On Nov. 10, AMD officially released its 4th generation EPYC server processors, codenamed Genoa. In this post, we'll talk about how this release affects the storage architecture and our plans.
Let's start with the main features:
More cores will be useful in building high performance All-Flash arrays. We still recommend having 2 cores per NVMe drive and still prefer single-socket configurations. The performance of the cores is increasing, but the performance of the drives will also increase significantly with the move to PCIe Gen5.
Samsung PM1743, for example, promises us 13GBps and 2.5M IOps for reads. Write performance approaches 7GBps. A basic RAID5 volume of 4 drives can theoretically sustain 50GBps/10MIOps reads and 20GBps writes.
And if we remember that there are monstrous solutions for 48+ drives, it becomes clear that the power of many cores will be needed.

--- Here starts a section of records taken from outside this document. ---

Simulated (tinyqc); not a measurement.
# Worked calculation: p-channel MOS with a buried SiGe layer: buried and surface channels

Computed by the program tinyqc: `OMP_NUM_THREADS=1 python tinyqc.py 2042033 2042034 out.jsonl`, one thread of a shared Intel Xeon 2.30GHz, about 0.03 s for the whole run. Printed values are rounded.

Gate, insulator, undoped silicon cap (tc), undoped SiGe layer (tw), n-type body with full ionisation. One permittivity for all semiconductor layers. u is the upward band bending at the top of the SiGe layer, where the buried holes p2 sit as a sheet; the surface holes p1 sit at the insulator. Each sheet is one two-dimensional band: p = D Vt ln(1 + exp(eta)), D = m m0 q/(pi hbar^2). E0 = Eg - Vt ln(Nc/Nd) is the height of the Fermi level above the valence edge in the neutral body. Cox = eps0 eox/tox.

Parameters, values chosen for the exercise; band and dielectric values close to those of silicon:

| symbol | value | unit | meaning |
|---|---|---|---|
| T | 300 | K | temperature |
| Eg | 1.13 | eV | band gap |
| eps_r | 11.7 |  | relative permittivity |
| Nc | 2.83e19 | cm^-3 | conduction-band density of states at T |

In addition to the backend performance increase, we got a proportional increase in the performance of the network controllers. NVIDIA Connect-X 7 SmartNICs give a performance of over 40GBps per adapter.
As a result, we are getting very powerful hardware and not every piece of software will be able to fully utilize it. Luckily, we see support for AVX-512 in Zen 4 microarchitecture, which will likely increase performance of some storage services. However, AMD has its own approach and uses 256b datapath.
On top of core performance increase, now in a two-socket configuration we can have up to 12TB of memory. That’s enough to house a sizeable database entirely in DRAM and periodically dump changes to non-volatile Flash.
Overall, we see a significant increase in performance on tasks that use HPC infrastructure. This, in turn, increases the performance requirements of the storage systems that supply the cluster with data and are used for checkpoint operations.
One of the most important additions is support for CXL 1.1 with some features from CXL 2.0 for Type-3 devices. It allows the CPU to address remote memory (Type 3 CXL devices – Memory Expansion) as local. Additionally, CXL can combine multiple expansion devices into a single interleaved NUMA node, and it also supports headless NUMA nodes. These Type 3 memory expansion drives are directly connected to the PCIe bus but will be networked before long.
One example of a Type 3 CXL device is Samsung’s Memory-Semantic SSD. It combines DRAM cache with NAND non-volatile storage much like many SSDs on the market today, but it’s accessed not via NVMe or SCSI but rather DRAM protocols, at DRAM speeds and latencies. While the huge cache buffers IO boosting random read performance by up to 20x, the drive’s controller flushes data to NAND.
Such solutions further blur the line between Storage and Memory. And their next generations will allow to disaggregate memory resources and interact with them as flexibly as with SAN. But it also creates new challenges for OS and system software developers, as data availability issues and requests for familiar services remain.
Xinnor plans to continue developing xiRAID and stay the performance leader on new generations of PCIe 5 compatible hardware. In addition, we are building products that allow us to work efficiently with disaggregated storage resources with heavy focus on HPC and AI tasks.
In the medium term, we plan to work on achieving high efficiency in storage, transport and processing using xPUs, and the development of the CXL specification and the emergence of real devices based on it, combined with our key development competencies, will allow us to move forward quickly.